I was born in New Westminster, British Columbia, but I’ve had the privilege of living in diverse locations in Canada. My elementary school years were spent in La Tuque, Quebec, and I remain grateful for the experiences there that indelibly shaped my character. In addition to many years spent living in various parts of BC, I spent seven years living in London, Ontario, while completing my PhD at the University of Western Ontario (Western). I now live in Ottawa with my partner and our dogs.
I completed an honors BA in philosophy at the University of Victoria (U-Vic) in Victoria, BC, in 1984 and subsequently an MA in philosophy at the University of British Columbia (UBC) in Vancouver in 1987. I attended Western from 1987 to 1994, where I focused on philosophy of science and early Analytic philosophy.
Throughout my career, teaching has been a passion. I began teaching as a graduate student in my second year of studies at Western (1988/1989). In my final year there (1993/1994) I was honored with the privilege of teaching two courses in the undergraduate honors stream, a first for a graduate student at that department. My first post-doctoral teaching appointment was a two-year leave replacement at Okanagan University College (now UBC Okanagan). In the following year (1996/1997) I taught at Simon Fraser University, Kwantlen University College, Langara College, and Douglas College before landing a permanent position at Capilano College (now Capilano University - CapU) in 1997. I taught at CapU for 11 years before resigning this position in 2008 to move to Ottawa where I worked briefly as a policy analyst for Health Canada. I re-engaged my teaching career in January 2009 at Langara College where I taught business ethics until the spring term of 2023, and I commenced teaching at the University of the Fraser Valley (UFV) in Fall 2009. I was Associate Professor of Philosophy there until my retirement in August 2023, and I am now Professor Emeritus.
At UFV, my teaching focused on the empiricist and analytic traditions, including advanced courses in the history of analytic philosophy and symbolic logic. In addition, I created and developed a course titled, PHIL412: Corporations, Globalization, and Ethics. This course was the inspiration for my recent book, A Philosopher’s Guide to Natural Capitalism: A Sustainable Future Within Reach (Routledge, 2024). The course and the book are deeply reflective of my interests and passions: issues arising out of the globalization of consumer capitalism, including inequality of opportunity, diminished democracy, environmental damage, worker exploitation, economic imperialism, and climate change, and sustainability. In regard to the latter, I am particularly concerned about the welfare of wildlife as a result of habitat loss and the welfare of animals generally as a result of exploitive, mass-production agricultural practices. I continue to work actively in these subject areas, conducting research, attending conferences, and publishing.

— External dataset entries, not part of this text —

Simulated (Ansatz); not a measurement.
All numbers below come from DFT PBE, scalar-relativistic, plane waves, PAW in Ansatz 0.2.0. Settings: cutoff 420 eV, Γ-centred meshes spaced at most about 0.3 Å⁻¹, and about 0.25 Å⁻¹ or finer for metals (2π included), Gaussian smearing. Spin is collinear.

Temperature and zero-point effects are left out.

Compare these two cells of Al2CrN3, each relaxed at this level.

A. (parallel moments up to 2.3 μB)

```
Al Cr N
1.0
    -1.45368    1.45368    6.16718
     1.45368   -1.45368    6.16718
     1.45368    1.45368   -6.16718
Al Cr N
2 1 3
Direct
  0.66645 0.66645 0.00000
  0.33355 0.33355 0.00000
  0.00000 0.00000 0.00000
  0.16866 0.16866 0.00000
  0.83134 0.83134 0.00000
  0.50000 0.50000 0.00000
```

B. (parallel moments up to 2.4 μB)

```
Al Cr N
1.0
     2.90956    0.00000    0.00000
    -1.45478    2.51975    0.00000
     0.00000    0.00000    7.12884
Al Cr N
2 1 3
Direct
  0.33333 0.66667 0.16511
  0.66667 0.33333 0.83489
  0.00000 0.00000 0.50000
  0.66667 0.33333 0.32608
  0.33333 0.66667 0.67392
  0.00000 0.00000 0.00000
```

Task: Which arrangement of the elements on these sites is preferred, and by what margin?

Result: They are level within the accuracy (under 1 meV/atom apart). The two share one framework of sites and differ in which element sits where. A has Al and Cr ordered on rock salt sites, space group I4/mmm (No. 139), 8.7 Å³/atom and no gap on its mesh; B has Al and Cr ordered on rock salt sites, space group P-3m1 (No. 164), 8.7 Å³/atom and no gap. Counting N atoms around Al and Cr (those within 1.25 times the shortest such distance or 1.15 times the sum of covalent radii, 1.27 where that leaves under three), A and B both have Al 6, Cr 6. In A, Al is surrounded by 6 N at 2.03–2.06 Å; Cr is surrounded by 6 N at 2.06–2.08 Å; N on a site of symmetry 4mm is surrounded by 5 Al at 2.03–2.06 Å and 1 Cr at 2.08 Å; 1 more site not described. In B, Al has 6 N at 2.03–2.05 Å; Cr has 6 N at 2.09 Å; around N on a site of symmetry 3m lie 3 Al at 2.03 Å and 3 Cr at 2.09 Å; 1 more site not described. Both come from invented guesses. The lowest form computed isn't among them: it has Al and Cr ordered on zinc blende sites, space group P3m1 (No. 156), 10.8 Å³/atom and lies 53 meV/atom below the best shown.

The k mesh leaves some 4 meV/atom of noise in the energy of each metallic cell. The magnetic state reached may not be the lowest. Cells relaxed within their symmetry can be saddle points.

Outside of work, I am keenly interested in fitness (cycling and weightlifting are my preferred activities), photography, and music. With photography, I focus on the interface of the artefactual world of humans and the natural world, and I like to work with texture and shading in the context of black & white photos. I am planning a long-term photo essay to document the effects of climate change in the Ottawa area. My interests in music are diverse. I like rock, particularly progressive rock, but I also love country, blues, jazz, power pop, and classical. I play drums and guitar, and I have a personal music collection of several thousand titles (vinyl records, CDs, and digital).